The one-mile race is for boys and girls 12 and under. Erin Clark of Old Chatham was the winning girl at 6:33. Chase Werner of Stuyvesant was the runaway winner for boys with a time of 5:51.

“It was easy,” the 12 year old said. “This is my fourth year in Sean’s Run.” He also runs the 800-meter and 1500-meter races on Ichabod Crane’s modified track team and plays soccer, baseball and basketball.

Eight-year-old Betty Gibbs of Rhinebeck said, “It was really, really hot,” as she cooled off with some water.

Twins Lana and Archie Messinger of Spencertown, both 6-1/2, both ran the race. “It was easy,” Archie said. They kept themselves cool with water. “They gave us cups, we threw it on our heads.”

Both twins were aware of what Sean’s Run is all about.

“He died,” Lana said.

“Car crash,” said Archie.

“Never drink alcohol in the car,” said Lana.

“Never take your seat belt off,” said Archie.

5K Run/Walk
Hot on the heels of Meghan’s Mile was the 5K Run/Community Walk.

Tony Avenia of Chatham was running it for the first time.

“I’m a fitness buff, but not a runner,” he said. His daughter, Meghan, 13, was running it for the second time and his son, Nicholas, 11, ran in Meghan’s Mile.

“It’s such a good event,” Avenia said. “It’s a great reason to be living in this area.”

Hundreds of people then filled the large starting area.

Chuck Terry of Albany won for the second year in a row, coming in with no one at his heels at 16:11.

“I was a little bit slower this year,” he said. “It was a little hotter. Last year, it was overcast with a little rain. It was easier, your body stays cool all the time.”

The champion said he’s not a big fan of the course.

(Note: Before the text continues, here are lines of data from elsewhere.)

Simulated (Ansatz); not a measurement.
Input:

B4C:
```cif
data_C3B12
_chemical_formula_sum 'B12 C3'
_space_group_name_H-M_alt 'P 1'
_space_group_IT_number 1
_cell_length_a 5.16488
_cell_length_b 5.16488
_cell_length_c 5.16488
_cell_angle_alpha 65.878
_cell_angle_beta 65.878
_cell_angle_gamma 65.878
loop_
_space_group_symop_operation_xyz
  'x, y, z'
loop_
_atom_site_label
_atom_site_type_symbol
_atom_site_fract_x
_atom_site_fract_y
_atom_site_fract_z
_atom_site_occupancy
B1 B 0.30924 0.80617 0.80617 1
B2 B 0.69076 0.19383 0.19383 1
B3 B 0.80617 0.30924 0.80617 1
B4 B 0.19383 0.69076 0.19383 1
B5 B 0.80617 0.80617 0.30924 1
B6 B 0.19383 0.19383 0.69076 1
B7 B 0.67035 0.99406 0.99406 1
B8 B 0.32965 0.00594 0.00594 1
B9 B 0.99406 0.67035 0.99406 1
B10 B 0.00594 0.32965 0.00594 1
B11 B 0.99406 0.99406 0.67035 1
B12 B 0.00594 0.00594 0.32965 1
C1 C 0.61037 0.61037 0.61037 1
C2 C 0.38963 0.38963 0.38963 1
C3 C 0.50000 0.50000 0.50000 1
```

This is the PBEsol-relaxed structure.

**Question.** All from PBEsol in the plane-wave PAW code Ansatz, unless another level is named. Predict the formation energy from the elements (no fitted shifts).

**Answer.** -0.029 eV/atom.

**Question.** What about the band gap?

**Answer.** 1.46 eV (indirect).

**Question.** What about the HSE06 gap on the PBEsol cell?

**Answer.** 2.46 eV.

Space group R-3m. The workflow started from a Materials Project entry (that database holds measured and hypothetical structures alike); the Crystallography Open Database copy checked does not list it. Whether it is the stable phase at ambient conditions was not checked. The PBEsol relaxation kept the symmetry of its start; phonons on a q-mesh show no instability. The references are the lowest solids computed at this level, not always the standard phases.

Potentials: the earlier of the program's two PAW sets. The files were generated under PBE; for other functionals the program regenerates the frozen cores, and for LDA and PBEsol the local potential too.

“It goes up and down,” he said. “I like the third part, through the town, but the first and second miles are hilly.”

Terry coaches at Hudson Valley Community College and brought five or six of his runners with him. Two of them, Eric Young and Dave Degon, placed third and fourth, respectively, so Hudson Valley accounted for three of the top four finishers.

Betsy Edinger of Greenwich was the top woman finisher, with a time of 19:45.

Kathy Case of Albany, who came in at 26:50, called it “an awesome run, a little hot.” She recently moved here from Central New York and was “very impressed” with the race. She, her husband and her son all ran.

Chatham High graduate Greg Linton came up from Brooklyn to run in Sean’s Run for the first time. He finished 66th with a time of 21:49. “I liked the course,” he said. “A lot of hills — makes it more challenging.” He said the only thing he didn’t like was the double-back on Pond Hill.

CHS track team hurdler Gabe Franck, who ran the course in 24 minutes, called Pond Hill “heartbreak hill.”

“I started out ahead, but died off on the hill,” he said. But he said it’s a good course. His mother, artist Mary Ann Davis, also competed, coming in at 32:22. She said Gabe had to sign a four-page document to attend the prom saying that he wouldn’t drink or drive with anyone who had been drinking.

“I’ve got to hand it to the French family,” she said. “This has taken on a life of its own.”

Coming in 55th out of 771 competitors, with a time of 21:05, was Robert Sansaricq. Sansaricq, who is autistic, ran Sean’s Run as his first competitive race a year ago, coming in at 25:37. He ran a number of races over last summer and continued training with his father, Ralph, throughout the winter.

Ralph was hoping his son would break 20 minutes, but he settled for coming in 4.5 minutes ahead of 2010.

“He was very brave,” Ralph Sansaricq said. “He competed. You’re competing against high school and college kids — he was holding his own.”

Awards, Grants, Speeches
Prior to the races, there were some awards and grants handed out in the high school auditorium.

The Outstanding Cross-Country runner went to Edinger and to Kevin Terbush of Burnt Hills High, Saratoga County.

The Columbia County Love of Running Awards went to Cailey Nieto of Chatham High and Max Ocean of Hawthorne Valley High.

The Chatham High Respect for All Awards went to Mylessa Sweet and Ryan Behrens.

Chatham Mayor Tom Curran said he was “impressed by this organization and the job they do educating youth about substance abuse.”

Chatham Central School District Superintendent Cheryl Nuciforo said, “The whole community is coming together to give a strong message to young people.”

Roger Coleman, publisher of Hudson-Catskill Newspapers, called Sean’s Run “one of the finest community events I’ve seen in 35 years of publishing” and predicted it would be around for years to come.

David Cutler is the first vice-president of First Niagara Bank, which has been the presenting sponsor for the past six years.

“I can’t tell you how proud I am,” he said. “It’s a great cause and we hope to be a presenting sponsor for years to come.”

With that, he handed Chairman Jeff French a check made out to Sean’s Run for $10,000.

Finally, $500 grants were presented to Students Against Drunk Driving chapters and similar groups at Averill Park, Berlin, Chatham high and middle schools, Mohanesen, Pine Plains/Stissing Mountain, Hoosick Falls, Hudson City Youth Department, the Peer Leadership Club in Lynch, Schodack/Castleton, Remove Intoxicated Drivers in Schenectady, Choices 301 in Albany and the Marathon Project in Dutchess County.